Political rope-a-dope: Reprise of federal executions
Muhammad Ali coined it the “rope-a-dope” almost 50 years ago, but the political folks in the Trump Administration are proving themselves masters of the technique. The tactic is simple: You back yourself into a seemingly vulnerable position — on the ropes — luring your over-eager opponent to launch an ill-conceived attack, for which you’re ready. When he does, you maneuver as planned and pummel the exhausted would-be aggressor.
The Administration’s surprise announcement last week that it will start executing federal convicts again — after a 16 year pause — is a classic example. There was clearly no sudden urgency to kill convicts incarcerated in federal prison for decades; after all, it’s been almost a thousand days since the inauguration. Nor is the public somehow clamoring for more executions — only some 2 percent even see crime generally as the nation’s most important problem, Gallup says.
The more plausible explanation is that re-starting federal executions is pure political rope-a-dope — cleverly timed for this week’s Democratic debates, especially tonight’s top-of-the-card bout between former Vice President Joe Biden and Senators Kamala Harris (D-Calif.) and Corey Booker (D-N.J.), who will flank him onstage. Unless candidates start showing some atypical grandstanding restraint, the ploy could work well — on two levels.

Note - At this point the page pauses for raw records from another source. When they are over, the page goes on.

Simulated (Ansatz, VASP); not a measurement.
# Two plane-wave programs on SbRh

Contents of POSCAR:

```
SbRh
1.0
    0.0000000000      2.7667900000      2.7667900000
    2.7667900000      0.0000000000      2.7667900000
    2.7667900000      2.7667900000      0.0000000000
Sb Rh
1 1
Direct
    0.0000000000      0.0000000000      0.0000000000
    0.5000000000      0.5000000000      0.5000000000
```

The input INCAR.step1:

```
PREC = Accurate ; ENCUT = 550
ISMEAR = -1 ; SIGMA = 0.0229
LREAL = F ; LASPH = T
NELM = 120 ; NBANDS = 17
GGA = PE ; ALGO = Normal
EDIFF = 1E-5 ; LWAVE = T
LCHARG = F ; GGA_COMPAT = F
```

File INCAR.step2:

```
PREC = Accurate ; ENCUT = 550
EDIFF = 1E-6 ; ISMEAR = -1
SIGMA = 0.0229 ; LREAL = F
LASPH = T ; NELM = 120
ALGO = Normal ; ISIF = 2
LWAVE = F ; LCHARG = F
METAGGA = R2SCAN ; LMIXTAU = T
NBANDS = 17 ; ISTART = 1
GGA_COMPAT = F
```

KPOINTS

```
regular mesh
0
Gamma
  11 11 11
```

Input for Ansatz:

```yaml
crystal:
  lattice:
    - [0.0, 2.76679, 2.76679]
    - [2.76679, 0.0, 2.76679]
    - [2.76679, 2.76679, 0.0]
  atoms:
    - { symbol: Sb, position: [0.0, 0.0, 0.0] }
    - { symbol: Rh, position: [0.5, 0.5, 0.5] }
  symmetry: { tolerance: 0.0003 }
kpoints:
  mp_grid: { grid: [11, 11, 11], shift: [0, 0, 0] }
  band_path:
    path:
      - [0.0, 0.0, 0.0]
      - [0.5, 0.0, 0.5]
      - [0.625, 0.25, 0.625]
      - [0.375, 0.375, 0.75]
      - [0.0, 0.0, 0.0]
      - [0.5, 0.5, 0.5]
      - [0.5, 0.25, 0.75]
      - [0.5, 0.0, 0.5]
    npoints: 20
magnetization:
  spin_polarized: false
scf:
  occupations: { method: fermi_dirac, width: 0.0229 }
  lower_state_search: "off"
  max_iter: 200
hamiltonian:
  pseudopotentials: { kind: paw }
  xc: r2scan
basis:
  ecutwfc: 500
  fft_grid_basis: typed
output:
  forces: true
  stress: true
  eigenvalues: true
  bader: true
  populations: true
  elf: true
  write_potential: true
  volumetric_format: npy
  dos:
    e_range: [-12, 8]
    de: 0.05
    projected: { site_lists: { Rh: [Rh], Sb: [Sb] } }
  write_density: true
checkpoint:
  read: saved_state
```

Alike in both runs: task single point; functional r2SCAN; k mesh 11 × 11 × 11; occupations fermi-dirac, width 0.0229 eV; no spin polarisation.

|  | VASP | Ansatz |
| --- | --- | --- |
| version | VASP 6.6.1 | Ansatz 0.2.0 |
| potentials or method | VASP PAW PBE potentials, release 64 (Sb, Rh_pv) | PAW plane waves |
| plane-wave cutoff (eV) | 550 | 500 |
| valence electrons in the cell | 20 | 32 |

Angling for the support of progressive activists in primary contests, some Democratic presidential hopefuls have already taken the bait. They’re outdoing one another condemning the “moral outrage” of the death penalty and suggesting that supporting capital punishment — as a clear majority of registered voters do — is essentially supporting racism.
It’s a set-up. In their zeal to demonstrate moral rightness, or simply improve their chance to build profile in the crowded field, they’ve forgotten how the death penalty has proven to be a bear trap for Democrats since George H.W. Bush creamed Michael Dukakis. Not so for the party’s most recent leaders: Secretary Hillary Clinton, President Bill Clinton, Vice President Al Gore all supported the death penalty in some cases, and President Barack Obama did not repudiate it.
Like any good wedge issue, the political potency of renewing federal executions far outstrips its day-to-day import for the broad electorate. Only 62 federal convicts — all found guilty of heinous crimes — are directly affected, and the issue is narrower than “the death penalty” generally, which is mainly a matter for each state, many of which have ended the practice. Timing the renewal announcement just a week before the Democratic debate, though, makes that divisive issue, one that would not otherwise merit precious debate time, a gotcha topic tough to resist.
Any Democratic debater who falls for it and wins the nomination can count on a modern-day reprise of Bush’s highly-effective Willie Horton advertisements that K.O.’d the “soft-on-crime” Massachusetts governor. No doubt the country will hear repeatedly and in gruesome detail the horrendous crimes committed by the five named child-murderers the Department of Justice wants to execute, and how bleeding-heart Dems prefer to “coddle” these monsters at taxpayer expense.
Better still from a GOP perspective, it’s an emotional wedge that promises to exacerbate the supposed split between Democratic progressives and the moderate voters the president needs to win re-election. And it’s tailor made for tonight’s expected reprise of the he’s-not-exactly-a-racist attacks on former Vice President Biden, who just happens to be the one Democrat consistently polling better than President Donald Trump head-to-head. It hardly matters that only one of the five convicts to be executed is Black. Biden has already been forced to back away from his “failure” to renounce the widely-supported death penalty earlier. Score one for the White House.
Democrats should call out the new rope-a-dope for what it is — another tactic to divide the electorate and energize “the base” with an emotional hot button issue of little consequence to Americans’ daily lives, doubly cynical when it involves the government’s solemn power over life and death. By refusing to take the bait and resisting the temptation to use federal executions against each other in a contest of moral purity, the Democratic contenders can hope to avoid going down for the count.
Mark Gerchick is a principal at Gerchick-Murphy, a strategic consulting firm focused on airlines and airports. He is a former acting Assistant Secretary of Aviation and International Affairs in Bill Clinton’s Department of Transportation (1994-1996) as well as former Chief Counsel for the Federal Aviation Administration. He has also served in volunteer roles in nearly every Democratic presidential campaign since Jimmy Carter, including as one of the team members managing Bill Clinton’s 1992 presidential transition and doing legal work and convention delegate selection for the Michael Dukakis campaign. He is the author of “Full Upright and Locked Position.”